Nothing
#' Duration-Based Quantities of Interest and Simulation Methods for the Cox Proportional Hazards Model
#'
#' The Cox proportional hazards model (implemented in R with \code{\link[survival]{coxph}} in the \code{survival}
#' package or with \code{\link[rms]{cph}} in the \code{rms} package) is one of the most frequently used estimators
#' in duration (survival) analysis. Because it is estimated using only the observed durations' rank ordering, typical
#' quantities of interest used to communicate results of the Cox model come from the hazard function (e.g., hazard ratios
#' or percentage changes in the hazard rate). These quantities are substantively vague and difficult for many audiences
#' of research to understand. The \code{coxed} package introduces a suite of methods to address these problems.

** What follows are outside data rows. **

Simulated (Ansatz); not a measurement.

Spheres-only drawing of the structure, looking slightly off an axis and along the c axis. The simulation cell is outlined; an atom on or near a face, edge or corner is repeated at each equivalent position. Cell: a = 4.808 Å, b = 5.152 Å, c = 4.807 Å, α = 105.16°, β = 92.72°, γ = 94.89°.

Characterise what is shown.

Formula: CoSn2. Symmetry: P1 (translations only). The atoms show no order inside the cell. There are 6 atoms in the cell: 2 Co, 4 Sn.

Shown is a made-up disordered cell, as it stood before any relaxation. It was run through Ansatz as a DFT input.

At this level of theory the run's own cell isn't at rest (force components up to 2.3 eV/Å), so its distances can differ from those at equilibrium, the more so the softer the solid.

#' The package allows researchers to calculate duration-based quantities from Cox model results, such as the expected
#' duration (or survival time) given covariate values and marginal changes in duration for a specified change in a
#' covariate. These duration-based quantities often match better with researchers' substantive interests and are
#' easily understood by most readers.
#' In addition, no standard method exists for simulating durations directly from the Cox model's data generating
#' process because it does not assume a distributional form for the baseline hazard function. The \code{coxed} package
#' also contains functions to simulate general duration data that does not rely on an assumption of any particular parametric
#' hazard function.
#' @section Duration-Based Quantities of Interest for the Cox Model:
#'
#' The \code{\link[coxed]{coxed}} function generates expected durations for individual
#' observations and/or marginal changes in expected duration given a change in a covariate
#' from the Cox proportional hazards model. Specifically, the methods can compute (1) the
#' expected duration for each observation used to fit the Cox model, given the covariates,
#' (2) the expected duration for a "new" observation with a covariate profile set by the
#' analyst, or (3) the first difference, or change, in expected duration given two new data frames.
#'
#' There are two different methods of generating duration-based quantities in the package.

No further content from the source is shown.